Really? Identifying leaders? Have we really degenerated to this point? News Flash – If you have to look for leadership it doesn’t exist…

Today’s post is not going to sit well with many in the leadership profession, but then many of my posts seem to have that effect. My premise is a simple one – Leaders need no identification as they instinctively and inevitably make their presence very well known. Place a leader into any environment and their impact will be immediately recognized. There is truth in the old axiom that says “the cream rises to the top.”

Here’s the thing…you really don’t need to work too hard to identify leaders within an organization – they are the ones taking on the greatest levels of responsibility and delivering on their commitments. They are the ones innovating and breaking down barriers. They are the ones who have earned the trust, loyalty, and respect of their co-workers. They are the ones people turn to when things get tough. They are the ones that inspire, motivate, and challenge others. They are the ones that put the needs of others, as well as the needs of the organization, ahead of their own. They are the ones who provide alignment and direction. They are the ones who are engaged. They get the job done, they stand out from the crowd, they don’t need identifying – you know who they are.

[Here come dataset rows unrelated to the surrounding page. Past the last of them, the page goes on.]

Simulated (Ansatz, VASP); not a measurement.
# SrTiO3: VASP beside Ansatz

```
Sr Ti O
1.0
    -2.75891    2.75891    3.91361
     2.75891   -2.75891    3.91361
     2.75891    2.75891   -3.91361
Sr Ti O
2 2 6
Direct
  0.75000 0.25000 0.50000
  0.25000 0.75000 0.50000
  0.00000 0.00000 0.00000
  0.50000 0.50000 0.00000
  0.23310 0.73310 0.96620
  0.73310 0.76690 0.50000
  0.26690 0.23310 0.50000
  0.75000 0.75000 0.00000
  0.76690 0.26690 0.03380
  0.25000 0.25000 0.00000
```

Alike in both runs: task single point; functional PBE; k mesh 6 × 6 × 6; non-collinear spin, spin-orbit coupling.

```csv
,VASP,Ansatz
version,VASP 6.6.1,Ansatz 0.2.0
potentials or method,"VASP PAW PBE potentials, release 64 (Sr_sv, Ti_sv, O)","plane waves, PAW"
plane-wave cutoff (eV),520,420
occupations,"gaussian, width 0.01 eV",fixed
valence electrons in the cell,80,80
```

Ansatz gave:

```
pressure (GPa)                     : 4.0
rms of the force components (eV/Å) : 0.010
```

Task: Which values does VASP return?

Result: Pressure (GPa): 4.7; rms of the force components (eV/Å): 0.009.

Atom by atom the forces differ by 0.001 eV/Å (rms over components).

I’ve seen many an executive or consultant attempt to identify leaders with interviews, tests, evaluations, etc., only to fail in miserable fashion. I’ve never been a fan of what I refer to as “make-work” disciplines. By that I mean practice areas that serve no real purpose other than to generate a revenue stream for a coach or consultant, or justify headcount within a department. In my opinion, the practice of leadership identification is simply based upon flawed business logic, and it is make-work in the purest form. I’m a huge advocate of refining initiatives that allow any level of talent to be developed to the maximum potential. Leaders and non-leaders alike need career-pathing, training, and development. I’m just not a believer in attempting to label someone as a leader and develop them as such when they are clearly not.

Let me be very clear – there is not always a direct correlation between testing well and leading well. Don’t give people tests – give them responsibility. There is really only one sure-fire method for identifying leaders – Do they have the character and integrity to do the right thing, for the right reason, at the right time. The answer to this test will be born out through their actions. Give them responsibility and see what they do with it. You’ll find out quickly enough if you have a leader.

Organizations short on leadership talent find themselves in such a position for a reason…current leadership failed to lead. If you find yourself within an organization that has a leadership vacuum you won’t fill it by drafting someone into a leadership role and hoping that they perform. Beyond the character test, the first prerequisite for leadership is the willingness to lead. As much as most companies don’t want to admit this, it is highly unlikely that you have anyone in your organization that has a great leadership attitude and aptitude that hasn’t already been identified.

Bottom line…the way you identify leaders is not through psychological profiling or some miraculous transformative process. You identify leaders by their actions and their performance. Real leaders will find you…you don’t need to go looking for them.